Some readers may know that I have been supporting Ron Paul in the republican presidential primary this time around. My decision developed, interestingly, at the same time that I was dong some new reading on Catholic social teaching, which by and large has the effect of discouraging libertarian ideas. This is not to say that it did not have that discouraging effect on me – it did; very much so, in fact. But at the same time, however, I was also becoming convinced that certain organs of government are being used more and more for (to put it kindly) less-than-upright purposes. A president like Dr. Paul, in my opinion, might serve to “de-fang” the organs of government which, in better times, might have put those fangs to good use.
But such things are not really the purpose of this post. The purpose is to share another, very informative post from The Distributist Review. This post, by James Baresel, highlights major differences between the principle of “subsidiarity” (an idea important to Catholic social teaching), and the libertarian idea of “small government.”

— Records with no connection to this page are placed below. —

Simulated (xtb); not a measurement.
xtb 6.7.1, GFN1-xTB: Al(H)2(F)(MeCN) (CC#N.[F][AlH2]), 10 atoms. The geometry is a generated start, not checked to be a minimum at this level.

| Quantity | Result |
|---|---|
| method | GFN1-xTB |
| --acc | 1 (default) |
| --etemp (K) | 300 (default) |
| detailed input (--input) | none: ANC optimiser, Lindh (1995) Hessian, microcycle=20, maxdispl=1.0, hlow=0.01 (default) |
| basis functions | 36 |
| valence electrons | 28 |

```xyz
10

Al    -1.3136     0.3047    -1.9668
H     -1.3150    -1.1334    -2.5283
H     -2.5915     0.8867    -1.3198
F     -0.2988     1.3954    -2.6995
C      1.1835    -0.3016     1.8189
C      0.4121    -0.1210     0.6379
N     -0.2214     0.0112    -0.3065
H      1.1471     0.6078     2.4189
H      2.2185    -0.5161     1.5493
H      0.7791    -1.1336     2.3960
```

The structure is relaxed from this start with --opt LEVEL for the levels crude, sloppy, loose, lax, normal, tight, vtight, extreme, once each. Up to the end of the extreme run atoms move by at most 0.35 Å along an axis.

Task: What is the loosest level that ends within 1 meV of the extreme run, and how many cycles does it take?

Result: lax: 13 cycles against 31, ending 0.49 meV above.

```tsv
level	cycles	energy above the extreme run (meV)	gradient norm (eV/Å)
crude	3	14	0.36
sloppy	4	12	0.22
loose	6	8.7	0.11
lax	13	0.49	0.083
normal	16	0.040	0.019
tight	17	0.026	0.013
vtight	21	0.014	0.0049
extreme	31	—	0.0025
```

To read Beresel’s post, click HERE.
The fact is, Catholic social teaching is divergent not only from libertarianism but also from much of American liberalism as well as (gasp!) American conservatism. How could it really be otherwise? The fundamental world-view of the Catholic is derived from the belief that God is the loving, provident Creator and Redeemer of ourselves and of this world in which we live. God created us in His own image and likeness in order that we might flourish in communion with one another and with all of creation, making up a symphony unto the praise of His glory. Exaggerated notions of personal autonomy, whether they come from the individualism of the “pro-choicer”, of the capitalist, or of the libertarian, have no place in the Catholic world-view, and hence also no place in Catholic social teaching.
So am I wrong to go with the libertarian Ron Paul then? In one place in his article, Beresel considers that those who see “a libertarian presidential candidate”‘s political philosophy as “significantly flawed” but support him because they believe he might be the candidate who will “most likely accomplish greater subsidiarity” may be “entirely correct on this point.” He doubts it, though. Any thoughts?